Russia: Plane Crashes with Lokomotive Ice Hockey Team

On the afternoon of September 7, 2011 an airplane carrying nearly all the players of the Lokomotive professional ice hockey team crashed only 500 meters after take-off near Yaroslavl in Russia. From the 45 passengers (including international team members from Belarus, Canada, Czech Republic, Sweden and Ukraine) only 2 survived. The plane was a Yak-42 of the executive charter airline Yak-Service and was on its way to Belarus.

One of the first videos [ru] from the scene of the crash was uploaded by migalki on YouTube. It shows the burning remains of the plane in shallow water.

Initial reactions

Ice hockey is the sport of pride for Russians and is adored countrywide. This is why the reactions to the catastrophe were even more vocal than for previous crashes, as it was considered not only a human loss, but also a loss for Russian hockey and Russian sport. Blogger Pilgrim-67 wrote [ru]:

Я много лет наслаждаюсь хоккеем. Локомотив в любых составах доставлял мне столько удовольствия своей игрой. Услышав об их гибели я испытал шок. В шоке и пребываю. Как будто кусок души вырвали.

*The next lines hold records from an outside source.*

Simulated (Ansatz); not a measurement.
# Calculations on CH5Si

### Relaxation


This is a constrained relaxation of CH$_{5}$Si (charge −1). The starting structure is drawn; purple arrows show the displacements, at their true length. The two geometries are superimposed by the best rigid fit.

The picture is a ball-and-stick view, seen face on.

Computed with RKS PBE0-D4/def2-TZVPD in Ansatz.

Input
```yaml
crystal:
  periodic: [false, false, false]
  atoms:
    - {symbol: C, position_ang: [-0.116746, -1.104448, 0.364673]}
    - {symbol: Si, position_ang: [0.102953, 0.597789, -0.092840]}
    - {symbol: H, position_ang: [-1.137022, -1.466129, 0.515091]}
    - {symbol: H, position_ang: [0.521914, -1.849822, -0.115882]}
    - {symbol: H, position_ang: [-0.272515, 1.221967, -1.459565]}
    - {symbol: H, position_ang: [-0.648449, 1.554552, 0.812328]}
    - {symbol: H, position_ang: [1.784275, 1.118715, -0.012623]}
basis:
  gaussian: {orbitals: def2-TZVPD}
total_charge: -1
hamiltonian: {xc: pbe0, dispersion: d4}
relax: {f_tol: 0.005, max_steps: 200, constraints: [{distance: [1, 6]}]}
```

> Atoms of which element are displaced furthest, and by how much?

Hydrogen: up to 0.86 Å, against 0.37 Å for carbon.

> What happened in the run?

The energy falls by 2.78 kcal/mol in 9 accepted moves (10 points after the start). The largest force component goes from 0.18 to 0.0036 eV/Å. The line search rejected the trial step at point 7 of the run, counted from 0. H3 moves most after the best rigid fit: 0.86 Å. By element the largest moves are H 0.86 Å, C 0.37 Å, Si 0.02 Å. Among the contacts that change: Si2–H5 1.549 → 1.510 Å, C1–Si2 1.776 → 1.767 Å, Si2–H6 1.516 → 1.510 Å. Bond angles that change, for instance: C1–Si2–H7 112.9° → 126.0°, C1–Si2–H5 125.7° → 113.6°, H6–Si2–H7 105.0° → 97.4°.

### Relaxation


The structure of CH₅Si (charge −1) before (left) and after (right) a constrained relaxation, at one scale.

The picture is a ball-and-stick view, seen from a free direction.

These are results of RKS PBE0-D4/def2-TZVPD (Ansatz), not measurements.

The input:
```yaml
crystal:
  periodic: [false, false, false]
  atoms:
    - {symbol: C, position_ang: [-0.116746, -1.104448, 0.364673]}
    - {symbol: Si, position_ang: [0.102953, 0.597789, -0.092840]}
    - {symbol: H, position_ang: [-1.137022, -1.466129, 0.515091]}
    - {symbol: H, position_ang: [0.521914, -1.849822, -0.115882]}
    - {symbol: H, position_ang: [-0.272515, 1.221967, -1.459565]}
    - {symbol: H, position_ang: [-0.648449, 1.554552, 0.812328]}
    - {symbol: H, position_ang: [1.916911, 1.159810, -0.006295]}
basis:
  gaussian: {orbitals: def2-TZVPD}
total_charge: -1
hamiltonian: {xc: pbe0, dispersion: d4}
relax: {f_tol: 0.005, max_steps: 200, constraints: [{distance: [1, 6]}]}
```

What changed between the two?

For many years I've been enjoying hockey. Lokomotive in any composition of players provided me with ample enjoyment with its game. After finding out about their deaths, I was shocked. I'm still in shock. As if someone had torn out a part of my soul.

One of the first collections of data on the tragedy was compiled [ru] on Livejournal by gooodvins in the Ru-hockey community.

A touching video statement announcing that the plane crashed [ru] by the president of the Kontinental Hockey League, Alexander Medvedev, was widely cited by the bloggers. He expressed his grief as he spoke to team supporters in an ice hockey rink in Ufa, and suggested a minute of silence to mourn.

Later on, Medvedev appeared again. Unable to conceal his emotions, he announced that the first match of the season of the Kontinental Hockey League had been cancelled.

Russian airspace – the most dangerous in 2011

This is the sixth deadly plane crash in Russia since January 2011, and it has incited another wave of demands to tighten safety controls, and retire the obsolete and unsafe planes of Russian airlines.

User grozaa exclaimed [ru]:

Сколько это будет продолжаться????????? ????Я плачу!!!!!!!!!!!!!!!!!!Вашу мать когда мы будем думать о безопасности перелетов?????????? Жизнь одна!!!!

For how long will it keep happening again and again???? I'm crying!!!! Damn, when will we be thinking of the flight safety????? You live only once!!!!

Avast85 wrote [ru]:

Блин как же так в 21 веке……. Е..чее правительсво неужели нельзя нормальные самолёты пускать в полёт(((((

Damn, it's such a pity in the XXI century…. Can't f…ing government let normal planes into the air ((((

Treblaine, however, was sure it was not the question of the plane, but rather a mistake of the pilot:

Хотя тут ошибка пилота судя по СМИ.
Як -42 один из самых надежных в мире.
Тем более тут ВИП самолет,за которым следят по полной.

According to the media, it was rather the pilot's mistake. The Yak-42 is among the most reliable in the world. Besides, it was a VIP-plane that is being looked over on a full scale.

newworld2011, said [ru] that a pilot's mistake could be only one factor of the crash, and the both the plane and the landing services contributed to the catastrophe.

Whom to blame?

The criticism immediately spilled over to political figures, mainly to Igor Levitin, the minister of transportation. He has held the seat since 2004, and his political career has survived 15 large crashes, including the crash of 96 senior members of the Polish government in 2010.

Blogger ky3necoff wrote [ru]:

Левитин железный человек. Столько катастроф, а он все так же сидит в своем кресле.

Levitin is an iron man. So many catastrophies, and yet he still has his seat.